Sir Richard Hadlee has expressed his shock at the sudden passing of former Australian cricketer Dean Jones, who he described as a good friend.
Jones died suddenly at the age of 59 in Mumbai last night of a suspected heart attack. He was working in India as a commentator for the Indian Premier League.
Jones played for Australia between 1984 and 1994, overlapping for a six year period with Sir Richard who retired from international cricket in 1990.
The former Black Cap pace bowler says the news took him by surprise.
"At 59 I mean that's far too young,: said Hadlee. "As a player and a competitor way back in our days in the 80s, yes we were at each other no question about that.
"We had some good contests on the field, but off the field we had mutual respect and over 30 odd years we developed a wonderful friendship, we did a lot of gigs together, we took the mickey out of each other. [We] had Christmas day with him actually last Christmas at his home in Romsey.
"That's the type of fella he was, he just had a lot of respect for other players, he engaged him. Just loved cricket, not only as a player but as a commentator, as a coach.
"At his home he's got part of the MCG playing outfield as part of his lawn, so that just shows you how much he loves cricket."
Jones played for Australia in 52 tests and 164 one-day internationals. He was known as a pioneering batsman in the 50 over game, as well as having impressive speed and fielding qualities - ones Hadlee took notice of.

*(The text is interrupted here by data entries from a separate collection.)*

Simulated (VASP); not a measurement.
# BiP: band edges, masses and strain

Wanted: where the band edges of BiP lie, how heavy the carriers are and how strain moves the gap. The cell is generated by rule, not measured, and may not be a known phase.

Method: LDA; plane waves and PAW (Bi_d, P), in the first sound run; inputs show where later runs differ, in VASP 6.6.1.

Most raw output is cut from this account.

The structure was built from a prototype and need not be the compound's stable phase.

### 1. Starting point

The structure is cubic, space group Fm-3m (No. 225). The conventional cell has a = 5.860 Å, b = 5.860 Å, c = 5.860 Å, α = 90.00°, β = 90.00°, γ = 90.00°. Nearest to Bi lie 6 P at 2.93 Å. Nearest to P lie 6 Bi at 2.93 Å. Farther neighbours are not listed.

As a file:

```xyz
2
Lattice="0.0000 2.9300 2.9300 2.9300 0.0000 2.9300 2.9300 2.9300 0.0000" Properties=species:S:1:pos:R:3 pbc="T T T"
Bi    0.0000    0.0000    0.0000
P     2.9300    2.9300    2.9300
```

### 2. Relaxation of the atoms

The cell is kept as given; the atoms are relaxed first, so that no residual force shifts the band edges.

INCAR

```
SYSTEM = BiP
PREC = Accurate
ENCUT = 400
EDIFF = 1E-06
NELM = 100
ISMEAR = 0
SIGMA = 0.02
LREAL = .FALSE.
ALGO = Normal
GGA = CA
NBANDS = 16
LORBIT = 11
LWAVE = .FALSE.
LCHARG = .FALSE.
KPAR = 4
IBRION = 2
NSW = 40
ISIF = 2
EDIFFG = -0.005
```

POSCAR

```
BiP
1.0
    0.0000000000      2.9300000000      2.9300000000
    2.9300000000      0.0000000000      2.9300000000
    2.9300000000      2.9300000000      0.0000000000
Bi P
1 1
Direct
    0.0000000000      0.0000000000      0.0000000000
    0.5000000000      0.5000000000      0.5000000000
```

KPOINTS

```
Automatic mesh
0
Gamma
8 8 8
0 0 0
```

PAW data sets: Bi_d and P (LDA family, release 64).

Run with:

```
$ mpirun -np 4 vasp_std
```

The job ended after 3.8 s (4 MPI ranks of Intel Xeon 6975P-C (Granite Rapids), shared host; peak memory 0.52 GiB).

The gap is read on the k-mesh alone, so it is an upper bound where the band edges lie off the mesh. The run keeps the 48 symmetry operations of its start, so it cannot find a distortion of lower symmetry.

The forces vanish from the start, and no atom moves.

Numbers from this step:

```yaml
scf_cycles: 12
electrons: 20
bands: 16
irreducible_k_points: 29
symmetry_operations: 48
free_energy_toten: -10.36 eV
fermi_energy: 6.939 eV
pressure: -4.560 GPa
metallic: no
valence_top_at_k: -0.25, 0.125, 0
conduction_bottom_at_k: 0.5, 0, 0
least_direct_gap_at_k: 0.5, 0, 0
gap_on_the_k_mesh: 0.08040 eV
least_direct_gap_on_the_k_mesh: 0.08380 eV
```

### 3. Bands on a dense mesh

"He was a great batsman in test cricket and a wonderful one day player, and I think he set the benchmark in one day cricket actually, more for his running between the wickets. He was so fast, stole a lot of runs and always had a smile on his face when he got to the other end.
"In our engagements we didn't say much of anything; I can't recall having a verbal stoush or anything like that. There was always a look, a nod, a wink, a glare and that's intimidation in itself."
"He said to me 'If you had bowled to me you wouldn't have gotten 400 test wickets'."